It would seem that there was an IT black hole which was unable to produce as quickly as the business demanded. I usually hear people say “Agile” is the solution to the IT bottleneck, rather than continuous delivery, but Tom made a point of saying that they were agile as well. I think continuous delivery helps teams to focus on the delivery aspect of agile, and gives us a way of bringing the delivery issues much further back down the line, where they can be addressed more easily, and not at the last minute. As I mentioned earlier, time-to-market was an important driving factor in choosing continuous delivery. I would also add that, in my experience, having a predictable time to market is of great importance to the business. You tend to find that project sponsors don’t mind waiting a couple of weeks, maybe longer, for a change to go live, as long as that estimate is realistic.

The Details

I won’t go into too much technical detail about the project they were working on, so I’ll summarise it like this:

  • Local virtualisation was done using Vagrant and VirtualBox, so dev’s could easily spin up new environments locally.
  • They used Git, and it wasn’t easy. Steep learning curve etc. Using submodules didn’t help either.
  • They had on-site Git go-to people, which helped with the Git learning curve.
  • Devs could deploy to any environment – this was useful for building up environments, but is scary as hell.
  • They kept the branches to a minimum – only for bugfixes or when doing feature toggle releasing.
  • They do check-in stats analysis to “incentivize” people. Small and frequent commits were rewarded.
  • They used Go (they have my sympathy).
  • They deploy using capistrano
  • They deploy to a versioned directory and use symlinks which helps with rollbacks (I’d say this was a pretty standard practice)
  • They use Kickstart and Chef to build workstations, and Chef-Solo for other environments
  • The servers are provisioned with VMWare, the base OS installed with Cobbler/Kickstart, and the “configuration” applied by Chef
  • Even the QA environment was load balanced!
  • This is a long list of bullet points

I was pretty interested with the idea of load balancing the test environment because it reminded me of a problem I had at a company I was working for a few years ago. We didn’t have a load balanced test environment but we did have a load balanced live environment, and one night we did a scheduled production release which just wouldn’t work. It was about 4am and things weren’t looking good. Luckily for me, a particularly bright developer by the name of Andy Butterworth was on hand, and he got to the bottom of the problem and dug us out of a hole. The problem was load-balance related of course. Our new code hadn’t been written for a load balanced cluster, but we never picked it up until it was too late. I’m not sure what past experiences drove Tom and Marc to implement a load balanced test environment, but it’s a good job they did, as Tom testified that it has saved their bacon a few times.

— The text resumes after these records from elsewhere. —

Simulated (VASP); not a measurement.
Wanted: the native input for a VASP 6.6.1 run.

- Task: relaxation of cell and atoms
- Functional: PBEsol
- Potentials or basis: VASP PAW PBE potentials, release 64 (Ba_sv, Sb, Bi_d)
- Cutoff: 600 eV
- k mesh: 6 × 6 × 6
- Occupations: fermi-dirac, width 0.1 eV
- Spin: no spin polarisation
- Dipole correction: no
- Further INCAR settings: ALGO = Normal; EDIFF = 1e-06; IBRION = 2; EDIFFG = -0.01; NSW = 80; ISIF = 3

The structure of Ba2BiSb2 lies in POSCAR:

Load balancing QA has saved our bacon a few times!

One of the other things that I was interested in was the idea of using Vagrant and VirtualBox for local VM stuff. I was surprised at this because they are also using VMware. I wondered why, if they’re already using VMware, they don’t just use VMware player for their local VMs?

I was also interested in the way they’d configured Go, which, at a glance, looked totally different to how we’ve got our one setup here where I’m currently working. I’m hoping Tom will shed some light on this in due course!

I loved the idea of using check-in stats to incentivize the team! I’m really keen on the whole gamification thing at the moment, and I’m trying to think of some cool gamified way of incentivizing teams where I work. The check-in stats approach that Tom talked about looked cool, they analyse the number of check-ins per person and also look at the devs comments too, and produce a scoreboard 🙂

More Than Tools

I’ve been to a few talks and conferences recently and one of the underlying messages I’ve got from most of them is that people and relationships are more important than tools, and by that I mean that it’s more important to get relationships right than it is to pick the right tools. Bringing in a new amazing tool isn’t going to fix the big problems if the big problems are down to relationships.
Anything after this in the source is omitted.